Trump Administration Live Updates: U.S. Charges Former Cuban President Raúl Castro With Murder
What We’re Covering Today
Cuba: The Justice Department indicted Raúl Castro, the former president and defense minister of Cuba, on murder and conspiracy charges in the deaths of four people in 1996. Mr. Castro was charged along with five others in the case. Read more ›
Cuba’s Response: The charges stem from the downing of two planes operated by a Cuban exile group that followed months of diplomatic wrangling. Cuba’s president, Miguel Díaz-Canel, said that his country had acted in self-defense after its airspace was repeatedly violated by “notorious terrorists.”
Pressuring Havana: The charges are an extraordinary escalation of the Trump administration’s pressure campaign against Cuba’s Communist government, and gets Secretary of State Marco Rubio closer to his long-held goal of transforming the country.
The indictment of Raúl Castro is an extraordinary escalation of the administration’s pressure on Cuba.

Alan FeuerFrances Robles and David C. Adams
Alan Feuer reported from New York, and Frances Robles and David C. Adams from Miami.
The Justice Department on Wednesday unsealed an indictment against Raúl Castro, the 94-year-old former president of Cuba, charging him with murder and a conspiracy to kill U.S. citizens stemming from the fatal downing 30 years ago of two planes.
The indictment, issued in Federal District Court in Miami, was an extraordinary escalation of the Trump administration’s multifaceted pressure campaign against Cuba’s Communist government. It also accused five others involved in the downing of the planes.
The charges, which were built on an earlier case first filed in 2003, brought to bear on Mr. Castro, the brother of Fidel Castro, the powers of the American criminal justice system at a moment of high tension with Cuba and saddled him with a maximum penalty of life in prison.
They also laid the grounds for potential action by the military to remove him from the country through a means similar to how U.S. Special Operations forces used an indictment against Nicolás Maduro, the former leader of Venezuela, to swoop into Caracas in a brazen operation in January and capture him.

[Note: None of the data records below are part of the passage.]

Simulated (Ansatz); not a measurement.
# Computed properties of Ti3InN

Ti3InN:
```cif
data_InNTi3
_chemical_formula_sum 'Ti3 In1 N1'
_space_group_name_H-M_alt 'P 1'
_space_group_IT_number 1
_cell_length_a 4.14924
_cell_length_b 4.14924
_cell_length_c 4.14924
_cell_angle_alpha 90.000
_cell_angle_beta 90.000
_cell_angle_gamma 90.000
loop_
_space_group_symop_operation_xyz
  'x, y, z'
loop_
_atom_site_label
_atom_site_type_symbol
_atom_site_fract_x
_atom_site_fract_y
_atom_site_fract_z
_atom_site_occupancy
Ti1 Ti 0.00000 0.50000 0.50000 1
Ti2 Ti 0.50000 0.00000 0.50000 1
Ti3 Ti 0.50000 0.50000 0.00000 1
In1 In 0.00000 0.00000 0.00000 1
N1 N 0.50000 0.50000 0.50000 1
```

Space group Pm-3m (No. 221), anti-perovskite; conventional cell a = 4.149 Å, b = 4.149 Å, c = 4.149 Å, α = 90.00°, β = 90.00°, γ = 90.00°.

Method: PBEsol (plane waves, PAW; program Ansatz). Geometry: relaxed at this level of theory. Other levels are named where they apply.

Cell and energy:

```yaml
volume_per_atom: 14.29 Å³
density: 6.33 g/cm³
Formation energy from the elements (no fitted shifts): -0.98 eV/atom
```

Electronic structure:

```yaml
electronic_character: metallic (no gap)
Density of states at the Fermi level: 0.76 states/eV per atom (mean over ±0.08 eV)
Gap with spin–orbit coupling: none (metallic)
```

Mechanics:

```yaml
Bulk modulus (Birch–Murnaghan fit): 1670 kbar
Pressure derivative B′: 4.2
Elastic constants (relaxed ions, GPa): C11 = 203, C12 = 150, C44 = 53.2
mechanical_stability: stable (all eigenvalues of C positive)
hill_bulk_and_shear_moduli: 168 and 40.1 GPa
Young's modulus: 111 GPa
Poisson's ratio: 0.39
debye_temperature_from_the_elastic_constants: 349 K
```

The superseding indictment was secretly returned last month and was announced at a news conference in Miami by Acting Attorney General Todd Blanche and Jason A. Reding Quiñones, the U.S. attorney for the Southern District of Florida.
They accused Mr. Castro and the others, including former Cuban pilots, of killing four people who died when the Cuban military shot down two planes in 1996 run by Brothers to the Rescue, a Cuban exile group that used aircraft to look for Cubans fleeing the country by sea. Fidel Castro took responsibility for downing the planes shortly after they were shot down, claiming that the organization had dropped anti-regime leaflets over Havana in earlier flights.
“My message today is clear,” Mr. Blanche said. “The United States and President Trump does not — and will not — forget its citizens.”
Echoing that theme, Mr. Quiñones said that Cuba’s Communist government had acted with impunity for decades, but that the indictment would finally hold some of its leaders accountable.
“Those who kill Americans,” he said, “cannot simply wait out American justice.”
When asked by reporters if the indictment was a prelude to U.S. military action in Cuba, Mr. Blanche said that decision was up to Mr. Trump and his foreign policy team.
In the 30 years since the planes were downed, Cuban American lawmakers, exile activists, survivors of the episode and family members of the victims have called for Raúl Castro, who was the minister of defense at the time, to be criminally charged. But Mr. Blanche had little to say when asked by reporters why an indictment in the case was returned now.
“Believe me, the thing which is most true is that for 30 years that has elapsed since then, the delay in justice has been the biggest injustice that has taken place,” José Basulto, who ran Brothers to the Rescue, said in an interview this year.
Ernesto Soberón Guzmán, Cuba’s ambassador to the United Nations, told The New York Times on Wednesday that the charges against Raúl Castro were an attempt by the Trump administration to create a pretext for military action against Cuba.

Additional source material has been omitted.